The latest EIA Short-Term Energy Outlook estimated 2010 production to grow by 1.9% to 61.1 bcf per day. Increased production in the face of sluggish demand has served to hammer natural gas prices by more than 30% since the start of the year.
We believe there will be one more push down in natural gas prices to come, and that should take prices down to new lows for the year.
Despite the bountiful supplies, there are signs of life on the demand front. The EIA forecasted overall natural gas consumption to increase 3.8% from 2009 levels to 64.9 bcf per day, which provides a 3.80 bcf per day shortfall to help sop up excess supply.
At current price valuations, it would appear that natural gas has virtually no weather premium priced in, and with peak hurricane season now upon us, prices could jump in a hurry. While inventories remain well above their five year average, that gap has contracted for eight straight weeks and is now just under 8.0%. This tightening has narrowed various spread relationships, which has greatly reduced the incentive to build inventories.
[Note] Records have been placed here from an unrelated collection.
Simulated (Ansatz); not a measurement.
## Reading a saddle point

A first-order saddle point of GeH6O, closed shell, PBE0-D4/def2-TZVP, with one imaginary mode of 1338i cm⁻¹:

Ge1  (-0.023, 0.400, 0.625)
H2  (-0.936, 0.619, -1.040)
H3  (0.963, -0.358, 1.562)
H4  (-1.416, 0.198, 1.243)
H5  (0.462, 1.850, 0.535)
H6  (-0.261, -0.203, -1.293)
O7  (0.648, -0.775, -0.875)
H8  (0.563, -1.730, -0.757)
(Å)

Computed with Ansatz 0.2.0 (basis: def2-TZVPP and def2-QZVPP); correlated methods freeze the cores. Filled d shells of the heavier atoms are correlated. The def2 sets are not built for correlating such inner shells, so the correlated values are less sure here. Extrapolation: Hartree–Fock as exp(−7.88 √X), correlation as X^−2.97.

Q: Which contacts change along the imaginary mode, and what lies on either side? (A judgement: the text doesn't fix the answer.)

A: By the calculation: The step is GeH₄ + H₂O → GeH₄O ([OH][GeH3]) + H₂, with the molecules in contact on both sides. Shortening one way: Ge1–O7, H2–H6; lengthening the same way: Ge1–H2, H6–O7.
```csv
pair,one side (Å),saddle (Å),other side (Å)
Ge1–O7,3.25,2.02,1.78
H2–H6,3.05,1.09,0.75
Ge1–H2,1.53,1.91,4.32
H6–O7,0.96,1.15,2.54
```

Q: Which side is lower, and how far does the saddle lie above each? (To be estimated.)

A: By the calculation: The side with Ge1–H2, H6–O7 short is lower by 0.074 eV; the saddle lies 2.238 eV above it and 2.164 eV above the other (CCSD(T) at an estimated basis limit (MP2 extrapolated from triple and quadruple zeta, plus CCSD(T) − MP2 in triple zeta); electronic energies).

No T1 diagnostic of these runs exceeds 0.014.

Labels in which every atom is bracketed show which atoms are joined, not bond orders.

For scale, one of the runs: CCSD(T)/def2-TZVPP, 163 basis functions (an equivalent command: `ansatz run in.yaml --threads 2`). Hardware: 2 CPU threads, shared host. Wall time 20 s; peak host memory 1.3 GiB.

The steep decline in prices has also attracted speculator selling and has pushed the spec net short position to extreme levels. If we discount the 2008 financial meltdown, the current position is nearing the 2007 extreme that occurred when natural gas was trading at around $6.000.
As mentioned earlier, we expect the slide in natural gas to continue and post new lows on the year to $3.800-$3.850. This has the potential to trap shorts into the market at a time of “cheap” valuations.